Issue #2691 has been updated by Marc Fournier.

Affected version changed from 0.25.1rc1 to 0.25.1rc2

I have more details about this issue.

As Brice suggested, I had a look at the performance of mysql but didn't
seem to be missing any indexes. Just to be sure, I dropped and recreated an
empty database, and let all the clients rebuild the content. I then tried
collecting all the resources on one node, but run in the same timeout/high
load issue again.

I also checked out 0.25.1rc2, but nothing magically happened in the
meantime and solved the issue...

I noticed that the SQL queries used to collect the resources were slightly
different between my 0.24.8 server, and the 0.25.1rc2 one.

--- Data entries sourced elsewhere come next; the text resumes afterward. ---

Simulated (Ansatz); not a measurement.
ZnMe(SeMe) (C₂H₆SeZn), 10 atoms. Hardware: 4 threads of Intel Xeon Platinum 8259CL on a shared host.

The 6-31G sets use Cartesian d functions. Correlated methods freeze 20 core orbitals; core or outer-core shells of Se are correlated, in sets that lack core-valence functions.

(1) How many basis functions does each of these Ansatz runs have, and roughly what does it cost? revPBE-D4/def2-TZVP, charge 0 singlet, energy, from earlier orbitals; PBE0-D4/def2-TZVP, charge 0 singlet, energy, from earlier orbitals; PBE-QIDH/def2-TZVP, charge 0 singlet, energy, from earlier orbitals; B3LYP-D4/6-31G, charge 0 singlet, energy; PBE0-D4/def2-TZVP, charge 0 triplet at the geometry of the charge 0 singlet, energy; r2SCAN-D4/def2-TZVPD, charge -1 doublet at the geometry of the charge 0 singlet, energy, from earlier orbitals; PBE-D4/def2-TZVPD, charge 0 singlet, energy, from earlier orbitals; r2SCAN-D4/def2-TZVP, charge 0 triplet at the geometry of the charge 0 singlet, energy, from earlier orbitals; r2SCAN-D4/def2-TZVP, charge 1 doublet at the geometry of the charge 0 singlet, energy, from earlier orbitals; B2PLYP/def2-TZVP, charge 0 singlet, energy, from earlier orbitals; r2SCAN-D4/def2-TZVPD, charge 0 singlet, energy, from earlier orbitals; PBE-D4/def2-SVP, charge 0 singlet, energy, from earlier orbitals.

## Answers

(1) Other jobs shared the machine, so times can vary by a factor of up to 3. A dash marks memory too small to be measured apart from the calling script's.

On the 0.24.8 server, the query returns about 150 lines, one line per
collected resource. The query sent to mysql with 0.25.1rc2 generates 202879
lines. When dumped to a text file, this is about 75 MB of data.

I can imagine puppetmaster would have some trouble digesting all this,
which could cause the timeouts and high cpu usage.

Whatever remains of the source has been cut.